If you think the zero tolerance policy separating a few thousand children from their families is bad, it’s going to get a lot worse because of another Trump policy. By executive order, he ended the Temporary Protected Status for immigrants from Honduras, El Salvador and Haiti, which means 273,000 children — all American citizens — might be separated from their parents, who will soon be deported.
TPS is granted by executive authority when situations get so bad in another country, often because of natural disaster, that we are hit with a wave of immigrants seeking safety in this country. This has been done under both Republican and Democratic presidents. It was granted for Honduras following the devastation of Hurricane Mitch in 1999, for El Salvador after two earthquakes in 2001, and for Haiti after that horrible earthquake destroyed much of that country in 2010.
The grant of TPS is then reviewed every 18 months and recertified, which happened for all three countries until Trump took office. Those who came here now face deportation, but many of them have children — 273,000 children from those three countries — who were born here and are thus American citizens. And those children have never even been to the countries they would be deported back to. The parents face a cruel choice:
More than 100 times that number of children — all U.S. citizens — will be placed in similar jeopardy if the Department of Homeland Security begins programs to deport more than 58,000 Haitians on July 22, 2019, more than 262,000 Salvadorans on Sept. 9, 2019, and 86,000 Hondurans on Jan. 5, 2020. Parents will be faced with the decision of whether to take their children — most of whom speak mainly English and know only life in this country — back to countries deemed by the State Department as not safe for travel, some with the highest homicide rates in the hemisphere.
Otherwise, parents will have to leave their children alone in the United States or, if they’re lucky, with relatives, or foster parents who they may or may not know, or some with “adult sponsors” chosen by federal agencies. The only other choice available to those parents would be to hide in the shadows as undocumented aliens. And that is what the ambassadors to the United States from El Salvador and Honduras, during an event at the Center for Strategic and International Studies (CSIS), predicted that most families would attempt. And DHS would undoubtedly begin a massive hunt for them.
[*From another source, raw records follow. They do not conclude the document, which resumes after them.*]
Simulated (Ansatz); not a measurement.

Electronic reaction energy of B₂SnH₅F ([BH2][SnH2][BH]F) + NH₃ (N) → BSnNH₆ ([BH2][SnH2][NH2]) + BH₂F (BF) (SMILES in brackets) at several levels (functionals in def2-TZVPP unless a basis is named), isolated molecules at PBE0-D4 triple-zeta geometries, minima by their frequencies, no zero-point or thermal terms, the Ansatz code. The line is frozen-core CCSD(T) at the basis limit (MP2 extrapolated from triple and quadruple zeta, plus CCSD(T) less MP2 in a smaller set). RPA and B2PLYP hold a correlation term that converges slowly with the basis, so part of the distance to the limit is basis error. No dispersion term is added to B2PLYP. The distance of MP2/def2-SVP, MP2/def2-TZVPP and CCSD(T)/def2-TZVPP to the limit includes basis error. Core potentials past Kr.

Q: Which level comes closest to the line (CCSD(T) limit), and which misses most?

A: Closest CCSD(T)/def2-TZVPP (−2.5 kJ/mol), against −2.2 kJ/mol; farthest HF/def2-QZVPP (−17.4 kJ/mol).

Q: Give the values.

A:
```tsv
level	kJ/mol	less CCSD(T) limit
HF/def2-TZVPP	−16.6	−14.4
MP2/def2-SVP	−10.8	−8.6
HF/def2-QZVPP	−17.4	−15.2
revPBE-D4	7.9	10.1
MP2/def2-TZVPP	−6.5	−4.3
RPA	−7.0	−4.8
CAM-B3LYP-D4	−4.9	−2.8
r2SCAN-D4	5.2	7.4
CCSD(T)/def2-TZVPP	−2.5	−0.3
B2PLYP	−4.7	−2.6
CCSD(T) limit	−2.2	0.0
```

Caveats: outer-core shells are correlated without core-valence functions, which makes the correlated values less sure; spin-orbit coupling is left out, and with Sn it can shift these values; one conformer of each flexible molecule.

This despite the fact that they are contributing greatly to the country already:
Various studies show that more than 80 percent of TPS beneficiaries work, pay taxes, and contribute an estimated $690 million each year into Social Security. It would cost an estimated $3 billion to deport them and the U.S. economy would lose about $4.5 billion each year in gross domestic product.
There is simply no rational reason to send them home at this point. What they should do is offer them immediate citizenship and make them naturalized Americans. They’re already here, they’re adding to the economy and the culture in many ways, they have children who were born here and are American citizens. To do otherwise can be driven only by bigotry, not rationality.